We do not believe that under the circumstances of this case the legal relations created by the transaction involving the purchase by American Car & Foundry Co. and Brill of 667 shares of Hall-Scott would have been fruitless without the subsequent organization of petitioner’s predecessor. As we have pointed out in our facts, the officers of American Car & Foundry Co. and Brill commenced activities in June, 1925, to purchase either the assets or the controlling stock of companies manufacturing buses, one of which was Hall-Scott. That was the principal goal of the plan, the creation of petitioner’s predecessor being only a secondary consideration. The creation of petitioner’s predecessor, however important, was not an indispensable condition of the general plan, “without which no other step would have been taken.” American Bantam Car Co., supra, p. 406.

In answer to respondent’s statement that “[he] can not understand how any theory can be advanced to support a purchase by a nonexistent corporation at the time when the agreement of purchase was entered into by the two existing corporations and the three individuals,” petitioner replies “that the American Car and Foundry Company and The J. G. Brill Company * * * were acting as promoters of a new corporation and their purchase of 667 shares of Hall-Scott stock must be considered as being for the use and benefit and in trust for the corporation to be formed.” In support of that statement petitioner cites Tulsa Tribune Co. v. Commissioner, 58 Fed. (2d) 937, reversing 21 B. T. A. 1405. We can not agree that that case is controlling of the issue before us. The court in that case stated:

* * * So, where options on property are procured for a corporation by a promoter of it, prior to its creation, the corporation, on its organization, has, by virtue of its right to ratify or adopt his contract, an equitable interest in the property, so that if the promoter takes the deeds he takes title for the use of the corporation. And where the promoter of a corporation takes a lease in his own name for the benefit of the corporation, and after its organization it ratifies his act, the lease becomes the property of the corporation. In a proper case a promoter wlio Las purchased property for the proposed corporation may be held as a trustee for the corporation in a suit by a creditor of the corporation to subject the land to the payment of his debt.

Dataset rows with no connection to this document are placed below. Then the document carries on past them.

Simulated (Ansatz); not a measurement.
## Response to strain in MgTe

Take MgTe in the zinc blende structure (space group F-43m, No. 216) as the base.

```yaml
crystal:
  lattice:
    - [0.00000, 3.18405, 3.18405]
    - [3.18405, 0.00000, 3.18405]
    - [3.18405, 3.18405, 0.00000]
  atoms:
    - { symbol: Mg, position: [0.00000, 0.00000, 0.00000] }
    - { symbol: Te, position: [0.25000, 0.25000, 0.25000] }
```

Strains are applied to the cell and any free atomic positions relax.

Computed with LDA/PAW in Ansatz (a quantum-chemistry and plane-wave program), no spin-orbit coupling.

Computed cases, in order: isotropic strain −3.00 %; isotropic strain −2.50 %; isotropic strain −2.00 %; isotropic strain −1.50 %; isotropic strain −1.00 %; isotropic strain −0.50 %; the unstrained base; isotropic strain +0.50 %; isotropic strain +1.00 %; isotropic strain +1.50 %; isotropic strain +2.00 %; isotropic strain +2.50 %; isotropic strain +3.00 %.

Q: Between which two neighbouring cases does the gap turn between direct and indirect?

In Fletcher, Cyclopedia Corporations, vol. 1, ch. 9, sec. 189, p. 598, it is stated:

The term “promoter” involves the idea of exertion for the purpose of getting up and starting a company (or what is called “floating” it) and also the idea of some duty towards the company imposed by or arising from the position which the so-called promoter assumes towards it. Á person is not in the position of a promoter, however, except in so far as he is assisting in the formation of the company, .in acting, or assuming to act, in its behalf, and is dealt with on the strength of his actual or assumed authority.

There is no support whatsoever in the record before us indicating that the two purchasing corporations at the time of the acquisition of 667 shares of Hall-Scott stock were acting as promoters on behalf of petitioner’s predecessor. The agreement of August 29,1925, by which American Car & Foundry Securities Co., the wholly owned subsidiary of American Car & Foundry Co., and Brill purchased 667 shares of stock of Hall-Scott in no way indicates that such shares were being purchased for a corporation thereafter to be organized.

This leaves for our consideration the questions of whether the control and proportionate interests tests of section 203 (b) (4) of the Revenue Act of 1926 were met in the transaction involved. We believe that the stipulated facts show they were. The several transferors of the shares of stock of Hall-Scott and Fageol Ohio were in control of the transferee, petitioner’s predecessor, within the meaning of the statute, immediately after the exchange,4 and the value of the stock received by each transferor was in proportion to the respective interests of such transferor in the property prior to the exchange. See American Bantam Car Co., supra; Bodell v. Commissioner, 154 Fed. (2d) 407.

We conclude, therefore, that in the circumstances of this case petitioner holds the stock of Hall-Scott and Fageol Ohio with an other than cost basis, as respondent contends.

Issue #.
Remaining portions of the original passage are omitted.